Report: U.N. Commits Human Rights Abuses Against Its Staff

This article is from the archive of The New York Sun before the launch of its new website in 2022. The Sun has neither altered nor updated such articles but will seek to correct any errors, mis-categorizations or other problems introduced during transfer.

The New York Sun

UNITED NATIONS – Far from a beacon of justice to the countries of the world, the United Nations is “in breach of its own human rights standards because of the unfair way it treats its own employees,” according to a report due to be released today by an independent panel of three international jurists hired by Turtle Bay’s Staff Union to investigate the United Nations’s internal justice system.

As the panel condemned the lack of transparency in the U.N staff complaints system, the chairman of a congressional body that may play a key role in approving American funds to refurbish the crumbling U.N. landmark building, Senator Coburn, a Republican of Oklahoma, said that before they send more money for the renovation project legislators would need to see more “transparency and sunshine” at the United Nations.

The three-man panel, headed by a British jurist who played a key role in such cases as last year’s decision to send former Argentinian dictator Pinochet to stand trial in his homeland, Justice Geoffrey Robertson, was appointed after U.N. staffers repeatedly complained about abuse by their superiors in the organization and the lack of accountable bodies in which to air their grievances.

“It was an eye opener,” Mr. Robertson told The New York Sun yesterday. Describing a system where everything is conducted “under wraps and in secret,” he said justice is all but impossible for Turtle Bay employees. The existing structure “is a sclerotic system that dates back to the League of Nations,” he said, adding he doubted it could be reformed under the current leadership of Secretary-General Annan.
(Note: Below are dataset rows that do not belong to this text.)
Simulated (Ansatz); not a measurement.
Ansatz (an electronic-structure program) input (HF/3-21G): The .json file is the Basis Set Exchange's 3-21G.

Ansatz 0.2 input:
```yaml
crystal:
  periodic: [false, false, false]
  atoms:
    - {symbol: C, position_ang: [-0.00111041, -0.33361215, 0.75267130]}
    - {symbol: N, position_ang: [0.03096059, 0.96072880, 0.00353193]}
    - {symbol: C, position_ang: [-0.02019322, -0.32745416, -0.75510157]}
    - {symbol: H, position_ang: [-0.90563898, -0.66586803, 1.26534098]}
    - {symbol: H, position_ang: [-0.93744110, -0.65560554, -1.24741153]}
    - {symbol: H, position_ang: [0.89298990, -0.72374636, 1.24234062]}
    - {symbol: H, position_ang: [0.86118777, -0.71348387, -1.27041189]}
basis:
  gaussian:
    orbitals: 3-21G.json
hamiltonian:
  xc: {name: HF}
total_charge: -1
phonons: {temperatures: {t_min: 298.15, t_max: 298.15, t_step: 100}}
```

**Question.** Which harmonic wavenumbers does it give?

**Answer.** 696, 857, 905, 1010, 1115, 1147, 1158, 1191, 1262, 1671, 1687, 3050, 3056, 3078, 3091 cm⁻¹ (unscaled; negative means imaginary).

“Reform has been on the U.N. agenda for over a decade, and there must be a real question over management resolve to progress it,” the report said, recommending that the General Assembly reconvenes in three years, under new leadership, reviving the attempt to promote reform ideas raised last year at a Turtle Bay summit of heads of state.

Mr. Coburn, who chairs the Senate’s Subcommittee on Federal Financial Management, Government Information, and International Security, said that while he would like to see more transparency across the whole U.N. system, the main target of his visit to Turtle Bay yesterday was to inspect the plan to renovate the decaying 1950s tower on First Avenue, and assess the procurement system related to it.

For Congress to approve funds for the renovation plan it “is going to require real sunshine,” Mr. Coburn told reporters, emerging from a meeting with the under secretary general, Mark Malloch Brown. He described the session as “frank exchange of views,” a well-worn diplomatic jargon for deep disagreements.

The meeting, planned some time ago, took place one week after a well-publicized speech in which Mr. Malloch Brown expressed doubts about the way “middle America” understands Turtle Bay, and in which he called on Bush administration officials to inform Americans better than do adversarial press bodies like Fox News and Rush Limbaugh.

“He misunderstands middle America,” Mr. Coburn told reporters after the session with the United Nations’s second in command. “We understand the value of the U.N.” he added. “Nobody in Washington does not want a U.N. We want a U.N. that’s functioning properly.”

The subcommittee Mr. Coburn heads plans a oversight hearing on June 20 in Washington into the United Nations’s so-called Capital Master Plan, the blueprint for the renovation of the crumbling building.

Last year, senators on the subcommittee held up an issue of the Sun that reported on the waste in the proposed plan, at the time estimated at $1.2 billion to execute. Since then, the plan’s projected cost has risen to $1.7 billion, and the American who headed it, Louis Frederick Reuter, has resigned in frustration.

After the United Nations spent $6 million on a design plan, the details of which were not disclosed to member states, the United Nations’s organ charged with finance, known as the Fifth Committee, recently asked member states to finance the next installment of the plan’s cost, assessed at $100.5 million. The committee, however, was unable to agree on how the funds would be spent.

The Bush administration nevertheless included a request for funding the American share of the installment – over $22 million – in its recent budget. The subcommittee’s hearing is designed to help Congress to decide whether to approve the funds or turn down the administration’s request.

Mr. Coburn said that without more information it will be difficult to approve more money. “It ain’t gonna’ fly with the American Congress,” he said. “The U.N. is going to decide what it does; the United States Senate isn’t going to decide what they do. But we are going to decide whether we are going to pay for it.”

Last week, Senator Sessions, a Republican of Alabama, and Senator Inhofe, a Republican of Oklahoma, joined Mr. Coburn in a letter to Secretary of State Rice, demanding “increased transparency and procurement reform at the United Nations before the international body embarks on an expensive and flawed plan to renovate the U.N. Headquarters complex in the high-rent district of New York City.”